Amanpour will take over the anchor chair in August.
Many were surprised at the shift. All three Sunday network news shows are heavily focused on Washington insider talk and domestic political issues while Amanpour is famed for her international coverage and has never handled American domestic news.
But that appears to be one reason for the change-to shake things up. ABC News President David Westin said, “With Christiane, we have the opportunity to provide our audiences with something different on Sunday mornings.”
Ian Cameron, executive producer of “This Week,” agrees Amanpour may give the talk show a new focus, but says that will be a return to its roots. He said the show featured more world news decades ago when David Brinkley was the host, but the focus probably changed, he said, because polls showed American news viewers were less interested in international news.
“That will be our challenge,” Cameron said. “We’ll need to explain to our viewers why we’re doing these stories, why it’s connected to their lives and what it means to them.”

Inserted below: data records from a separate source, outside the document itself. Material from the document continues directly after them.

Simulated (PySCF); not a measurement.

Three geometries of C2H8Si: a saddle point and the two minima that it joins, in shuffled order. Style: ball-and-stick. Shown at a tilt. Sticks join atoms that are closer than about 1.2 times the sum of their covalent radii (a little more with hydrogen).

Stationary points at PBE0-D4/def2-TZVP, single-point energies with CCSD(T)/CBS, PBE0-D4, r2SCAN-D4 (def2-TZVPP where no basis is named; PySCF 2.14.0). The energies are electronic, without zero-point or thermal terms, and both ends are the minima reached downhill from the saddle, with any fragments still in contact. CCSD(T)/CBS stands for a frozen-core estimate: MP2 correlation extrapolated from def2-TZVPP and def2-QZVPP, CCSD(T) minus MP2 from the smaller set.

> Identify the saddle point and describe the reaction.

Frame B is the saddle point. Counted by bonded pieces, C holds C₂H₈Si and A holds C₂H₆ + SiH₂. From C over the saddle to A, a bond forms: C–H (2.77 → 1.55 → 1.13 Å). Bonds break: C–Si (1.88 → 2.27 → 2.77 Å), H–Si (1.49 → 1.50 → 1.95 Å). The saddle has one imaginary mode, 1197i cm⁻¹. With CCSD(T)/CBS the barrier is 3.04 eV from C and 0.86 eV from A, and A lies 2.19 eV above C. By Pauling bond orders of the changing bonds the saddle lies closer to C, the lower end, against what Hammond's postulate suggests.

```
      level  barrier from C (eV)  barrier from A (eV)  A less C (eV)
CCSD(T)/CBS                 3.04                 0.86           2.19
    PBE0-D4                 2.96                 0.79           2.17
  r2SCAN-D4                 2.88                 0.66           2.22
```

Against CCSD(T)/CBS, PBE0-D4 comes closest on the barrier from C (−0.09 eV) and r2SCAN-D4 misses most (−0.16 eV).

As to those who criticize Christiane’s novice knowledge of domestic subjects, Cameron said she will learn to be an expert just as she learned about the different conflicts she reported on for CNN.
Amanpour said, “I didn’t know about war until I started covering it.… I didn’t know about famine until I was in the middle of one.”
Amanpour is not an American citizen, a fact that has elicited no comment so far. She is a British-Iranian dual national. She and her American husband lived in London for most of the past decade before shifting to New York in 2008. Amanpour will commute to Washington from New York.
In her new ABC anchor seat, she and “This Week” will be measured against the number one Sunday talk show, NBC’s “Meet the Press,” hosted by David Gregory, and CBS’s “Face the Nation” with Bob Schieffer, which is in the number two position.
This season, an average of 2.7 million viewers have tuned into “This Week” every week, just 90,000 fewer than “Face the Nation.” Audience tracker Nielsen Co. said “Meet the Press” won by a large margin-3.3 million viewers a week.
CNN Worldwide President Jim Walton had nothing but accolades for his departing star. “Her work burnished our news brand and gave it authority. CNN and Christiane helped make each other great,” he said.
Amanpour has been seen less in recent years by CNN viewers in the United States as her main assignment has been a daily international news program shown only on CNN International, which isn’t broadcast in the United States.
ABC said Amanpour would not appear only on “This Week,” but would appear on other ABC News shows “to provide international analysis” and to anchor prime time documentaries on international topics.
The spot on “This Week” opened up when George Stephanopoulos, who worked in the Bill Clinton White House, left in December to co-host ABC’s “Good Morning America.” Since his departure, internal ABC candidates, such as Jake Tapper and Terry Moran, have filled in.
Amanpour’s father is Iranian and her mother is British. She was born in London, but the family moved to Tehran when she was an infant. She grew up bilingual. At age 11, she returned to England and boarding school. She came to the United States to attend college at the University of Rhode Island; a fellow housemate was John F. Kennedy Jr. After college she went to work for CNN in Atlanta. When she became a media star and could write her own ticket, she based herself in London.
In the 1990s, she met James Rubin, an American who was then the spokesman for the State Department. They married in a well-publicized wedding ceremony in 1998. They have one child, Darius, now 10. Amanpour said they decided to alternate living in Britain and America.